Villa’s bright new future didn’t get off to the ideal start. Dave Woodhall reports.
It’s one of football’s great clichés that the worst time to play a newly-promoted side is at the start of the season. I’ve no idea if that claim’s got any basis in fact, but sides that have just come up do seem to pull off surprise results in the opening weeks. Villa’s defeat at West Ham, therefore, wasn’t the biggest upset of the weekend.
In fact it was a bit too predictable. Villa defended reasonably well, but when you don’t look like scoring one mistake is always likely to prove costly. The big problem, as has been seen throughout pre-season, is that our midfield can keep the ball all day in the areas where it doesn’t matter, but the killer pass isn’t there. It was one of those afternoons when nobody played badly but neither was anyone outstanding or looked likely to deliver that one moment of inspiration that changes a match. In fact, as the game went on it grew increasingly like the sort of turgid 0-0 draw Alex McLeish dreamt of, except that West Ham had already scored. The most worrying aspect of the afternoon was Villa’s lack of urgency in the final minutes. Given that we had four new signings in the team, the least I expected was a bit more desire. In fact, and going off the subject a bit, the whole of London appeared to be a bit lethargic. Maybe it was the weather, or possibly a post-Olympics hangover.
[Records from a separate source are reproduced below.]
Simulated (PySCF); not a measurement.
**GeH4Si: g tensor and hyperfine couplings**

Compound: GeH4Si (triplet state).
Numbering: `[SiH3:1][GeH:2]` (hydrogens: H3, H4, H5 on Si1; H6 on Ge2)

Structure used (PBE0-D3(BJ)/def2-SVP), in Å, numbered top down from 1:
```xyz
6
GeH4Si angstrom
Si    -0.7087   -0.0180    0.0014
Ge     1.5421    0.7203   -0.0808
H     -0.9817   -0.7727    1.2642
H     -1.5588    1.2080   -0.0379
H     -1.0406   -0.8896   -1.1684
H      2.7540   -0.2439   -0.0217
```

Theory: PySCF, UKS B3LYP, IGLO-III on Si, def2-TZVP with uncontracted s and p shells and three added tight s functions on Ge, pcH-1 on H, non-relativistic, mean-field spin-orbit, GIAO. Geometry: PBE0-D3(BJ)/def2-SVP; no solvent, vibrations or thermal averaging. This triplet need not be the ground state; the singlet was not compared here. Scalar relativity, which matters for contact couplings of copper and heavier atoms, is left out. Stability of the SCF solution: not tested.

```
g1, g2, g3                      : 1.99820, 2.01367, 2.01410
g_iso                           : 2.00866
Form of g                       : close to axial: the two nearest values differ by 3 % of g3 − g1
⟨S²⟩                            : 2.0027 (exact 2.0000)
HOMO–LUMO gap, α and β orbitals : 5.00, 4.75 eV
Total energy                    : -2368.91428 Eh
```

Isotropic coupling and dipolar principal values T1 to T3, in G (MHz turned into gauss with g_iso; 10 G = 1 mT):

The result wasn’t a disaster – look in the direction of Norwich, Shepherd’s Bush and, if you can stop sniggering, Liverpool for those. Villa’s problems are obvious, comparatively minor and nothing that a bit more wheeling and dealing in the transfer market over the next couple of weeks can’t put right. I don’t think anyone expects huge sums to be spent by the end of the month, but some more money has to be found by the board in order to continue the spirit of optimism which heralded the arrival of this year’s new manager.
Speaking of whom, for Paul Lambert the pressing question must be how he will bring some shape and balance to a team which seems lacking in both. His biggest dilemma seems to be what to do with Darren Bent, who if he doesn’t score contributes nothing else to the game. Bent either has to have a team built round him, or Lambert has to think seriously about selling one of the deadliest goalscorers in the country. Villa’s season may depend on the manager’s decision.
And a final message to West Ham’s owners, who seem to have spent years touring the country alternately begging and demanding that someone gives them a new stadium for whichever club they happen to be running at the time:
Despite a heavy press advertising campaign, and despite the combination of promotion, good weather and a sold-out away section, your first game back in the Premier League still didn’t sell out. So why do you need something twice the size?